Proposed FCPS budget acknowledges concerns about teacher pay


Cedric Tchommo, Staff Writer

Superintendent Dr. Michelle Reid’s proposed 2023-2024 FCPS budget is an attempt to smooth over the blow of inflation, ease the pay gap between teachers in other states, convince new teachers to come to FCPS and retain already working teachers. The budget proposes an increase of 2.22% for eligible employees, a 3% market scale adjustments for all employees, a $19.9 million for 1% retention bonus for eligible employees and a $4.3 million for step extension for all salary scales. A low salary, a high cost of living and an inflexible schedule is causing a large number of teacher vacancies in Northern Virginia, contributing to the reasons the budget was proposed. 

“I do think that salary is a significant factor in why teachers leave,” 27-year social studies teacher John Downes said. “Fairfax County teachers have good benefits, and, depending on when you start teaching, retirement. There are other factors that have teachers leaving the profession. Many leave because of the immense pressures that they feel in their responsibilities as teachers. The teaching profession is getting harder and harder with more and more expectations placed upon teachers from students, parents, and leadership in the county.”

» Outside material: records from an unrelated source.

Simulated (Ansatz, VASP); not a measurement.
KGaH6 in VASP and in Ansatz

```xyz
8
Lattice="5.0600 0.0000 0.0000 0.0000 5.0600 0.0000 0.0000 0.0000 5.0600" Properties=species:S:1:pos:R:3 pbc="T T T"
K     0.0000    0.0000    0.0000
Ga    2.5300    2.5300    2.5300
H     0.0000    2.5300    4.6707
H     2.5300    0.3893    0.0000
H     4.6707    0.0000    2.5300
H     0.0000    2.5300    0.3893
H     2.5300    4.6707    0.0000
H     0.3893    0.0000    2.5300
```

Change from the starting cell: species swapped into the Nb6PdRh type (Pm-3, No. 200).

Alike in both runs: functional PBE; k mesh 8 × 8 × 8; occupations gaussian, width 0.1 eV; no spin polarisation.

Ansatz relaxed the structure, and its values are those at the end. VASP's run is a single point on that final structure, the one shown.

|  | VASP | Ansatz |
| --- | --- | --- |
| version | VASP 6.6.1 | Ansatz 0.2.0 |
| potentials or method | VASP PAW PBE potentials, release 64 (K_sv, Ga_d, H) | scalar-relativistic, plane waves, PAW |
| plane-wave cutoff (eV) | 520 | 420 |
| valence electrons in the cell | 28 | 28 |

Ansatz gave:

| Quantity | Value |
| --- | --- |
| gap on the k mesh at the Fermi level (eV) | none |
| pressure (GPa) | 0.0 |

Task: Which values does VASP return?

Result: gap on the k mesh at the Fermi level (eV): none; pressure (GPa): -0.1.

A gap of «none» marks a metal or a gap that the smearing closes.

Though FCPS school’s teacher salary averages are some of the highest in Northern Virginia, having many schools ranked near the top of salary according to InsideNova, the high cost of living and inflation are factors in nullifying this.

“It is a fact that the salary teachers get does not match the cost of living in Northern Virginia,” Downes said. “Basic math shows that this area is massively expensive to live in, and our cost of living increases are usually around at little more than 2-3%, much lower than the increased costs of living which are around 8%. Inflation is horrific right now, and our teacher salaries have not kept up with the cost of living and inflation. Many teachers in this county have second or third jobs to make ends meet.”

Virginian teachers make 32.7% less than other college-educated workers according to a report by Economic Policy Institute, making $53,933 compared to $60,160 for other professions. 

“It’s a profession historically dominated by women and women are paid considerably less than men in our society, ” special education teacher Kevin Hickerson said. “You also take into account that people believe that teachers are ‘saviors’ and should be doing this work on the cheap because they want what’s best for kids. Our leaders and elected officials have taken that generosity for granted.”

The budget isn’t enough, some say, as the money is considered to not be enough and it doesn’t match the rise of inflation. However, the efforts being made to improve teacher salaries by Dr. Reid are not going unnoticed.

You also take into account that people believe that teachers are ‘saviors’ and should be doing this work on the cheap because they want what’s best for kids. Our leaders and elected officials have taken that generosity for granted.

— Kevin Hickerson

“I think she is in a tough spot and is doing the best she can in the current environment,”  Hickerson said. “The Board of Supervisors are the ones who fund 73% of our budget and they need to increase funding for all public employees like the county employees, fire, police and, of course, educators.”

The limitations on the salary of an FCPS teacher concerns aspiring teachers as well as current ones. Senior Anushka Chivaluri is an aspiring teacher and understands the problems of her profession.

“I recognize that I am going into a field where the pay famously does not reflect the effort of its workers,” Chivaluri said. “As the chief technical officer of my robotics team, I am surrounded by future engineers and it is a constant reality check for me to realize that I will be paid far less in my field for working just as hard as my peers in tech-related positions. As the cost of living is on the rise, the disparity between teacher pay and other occupations worries me.”

However, many aspiring teachers born in FCPS want to stay there, despite their concerns. Their familiarity and appreciation for the schools attracts them, as does the mostly good reputation the district has. FCPS is ranked sixth by Niche for the best school districts in Virginia.

“My fellow aspiring teachers and I agree that northern Virginia is definitely a good starting place for us as most of us grew up here,” Chivaluri said. “I personally am enticed by the idea of working in FCPS because I like the positive, encouraging environment that these schools create for both students and teachers.”

The budget will be approved on May 25 by the FCPS School Board, and will begin on July 1.

“The budget will be adopted,” Hickerson said. “It more than likely will have a couple of tweaks here and there but that happens in an over 3 billion dollar budget.”